Gilroy
– Children in California who went to preschool regularly before
the age of 4 entered kindergarten better prepared than those who
did not, whether they were from rich or poor families, according to
a recently released study.
By Lori Stuenkel
Gilroy – Children in California who went to preschool regularly before the age of 4 entered kindergarten better prepared than those who did not, whether they were from rich or poor families, according to a recently released study.
Conducted by Policy Analysis for California Education and the University of California, the study found that attending preschool not only helps kids make developmental gains, it boosts their pre-reading and math skills.
Researchers studied 2,314 kindergarteners from across the state and all ethnicities and income levels.
Regular attendance – about 17 hours per week – and enrollment before the age of 4 makes the benefits of preschool even more pronounced.
The study’s authors said they were surprised to find that when students start kindergarten, the achievement gaps that will be apparent in eighth grade math are already established.
“Parents and policymakers often blame the schools for the notorious achievement gap that divides children from rich and poor families,” said Dr. Margaret Bridges, the developmental psychologist who directed the study, in the study’s release.
But preschool also appears to greatly help shrink the achievement gap across the board, in fact nearly closing it between students who attend.
Latino children who attend preschool narrow the skills gap between them and their white counterparts by a third of a school year.
But middle-income kids continue to benefit when they go to preschool, as well. Middle-income students enter kindergarten more than half a grade level ahead of their peers in pre-reading skills when they enrolled before the age of 4.
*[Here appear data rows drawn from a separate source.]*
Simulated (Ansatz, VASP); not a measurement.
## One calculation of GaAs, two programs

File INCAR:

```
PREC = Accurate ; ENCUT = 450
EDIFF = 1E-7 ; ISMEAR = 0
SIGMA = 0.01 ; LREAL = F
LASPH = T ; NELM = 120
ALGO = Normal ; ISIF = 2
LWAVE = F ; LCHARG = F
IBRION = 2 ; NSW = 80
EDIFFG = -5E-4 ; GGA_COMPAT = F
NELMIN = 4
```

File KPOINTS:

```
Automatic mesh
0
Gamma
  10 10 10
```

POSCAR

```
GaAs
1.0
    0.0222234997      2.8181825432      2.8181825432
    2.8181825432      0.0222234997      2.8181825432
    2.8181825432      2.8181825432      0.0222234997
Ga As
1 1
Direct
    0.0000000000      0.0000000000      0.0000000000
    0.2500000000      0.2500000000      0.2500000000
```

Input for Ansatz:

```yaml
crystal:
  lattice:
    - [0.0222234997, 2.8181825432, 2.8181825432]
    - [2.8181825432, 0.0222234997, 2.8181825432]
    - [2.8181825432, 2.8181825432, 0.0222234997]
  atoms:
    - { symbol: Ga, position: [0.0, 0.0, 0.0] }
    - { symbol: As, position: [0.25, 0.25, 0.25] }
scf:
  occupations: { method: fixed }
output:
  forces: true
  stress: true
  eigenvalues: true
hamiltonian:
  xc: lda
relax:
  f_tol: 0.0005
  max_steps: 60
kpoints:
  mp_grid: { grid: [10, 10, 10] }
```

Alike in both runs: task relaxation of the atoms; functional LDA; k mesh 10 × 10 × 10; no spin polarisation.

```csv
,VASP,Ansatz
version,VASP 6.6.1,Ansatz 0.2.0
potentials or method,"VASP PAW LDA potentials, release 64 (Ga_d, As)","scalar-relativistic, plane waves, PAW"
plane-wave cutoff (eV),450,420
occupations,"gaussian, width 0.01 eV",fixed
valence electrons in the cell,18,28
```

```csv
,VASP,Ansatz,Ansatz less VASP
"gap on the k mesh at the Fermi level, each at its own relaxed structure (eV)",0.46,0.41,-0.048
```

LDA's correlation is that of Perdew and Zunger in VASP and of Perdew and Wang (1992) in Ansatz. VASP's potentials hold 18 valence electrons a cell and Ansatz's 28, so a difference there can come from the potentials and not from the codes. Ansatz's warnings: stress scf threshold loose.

Debra Aboytes, Early Learning Initiative administrator for Gilroy Unified School District, said she was not surprised by the study’s findings.
“It was validating the information we have,” Aboytes said.
She said the study’s focus on closing the achievement gap between groups of students, although kids enrolled in GUSD’s state and federally run preschools are a targeted population.
All are low-income and the majority are English Language Learners, students who will regularly lag behind their English speaking counterparts.
“We’re trying to give a boost to their kindergarten readiness,” she said.
Aboytes recently reported that the state preschool, which served 135 student in six classes last year, tentatively showed students were making gains in reading, math and in English language development.
The study also found that Latino children were much less likely to enter preschool than white children, with 38 percent of Latino 4-year-olds enrolling, compared to 58 percent of whites.
African-American parents enrolled their children at higher rates and for more hours a day than other parents.